Rating:  Summary: Great Book! Many Insights! Review: Even if you dont like the conclusions drawn by Mr. Hobsbawm, this book leaves you thinking about how history (mankind) made itself so far... Really a great title to learn a little more about history.
Rating:  Summary: The Age of Extreme Review: Excellent! The best history of our century there is.
Rating:  Summary: Proves that history is not over Review: Fukuyama claimed that with the fall of the Eastern Block, history was over. Wrong, says Hobsbavn - only an epoch has ended. The short twentieth century, the age dominated by war. Hobsbavn revolutionised history by refusing to adhere to the somewhat artificial restraint of centuries. Instead he has split up the ninetenth and twentieth centuries in four distinct epochs. And does it work! This was his fourth book on the subject, and it created quite a stir when it came out.
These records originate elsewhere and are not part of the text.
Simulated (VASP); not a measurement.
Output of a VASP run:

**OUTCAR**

In retrospect it seems obvious to say that up until 1991 we lived in an age that were stillsuffering from the effects of the first world war. Hobsbawn even claims that the first world war did not really end until 1991. Now we have entered an era which is ruled by other historical processes.
Hobsbawn is a socialist, but he does not rub it in, in this book at least. Rather, he, for me at least, comes out as a very clear thinker. He is not stuck in ideology, especially when he praises Ronald Reagan, or the northern European monarchies. His ideas about art during the age of extremes are interesting, but are bound to provoke; are the only operas of note during the twentieth century really just King Ubu and Peter Grimes?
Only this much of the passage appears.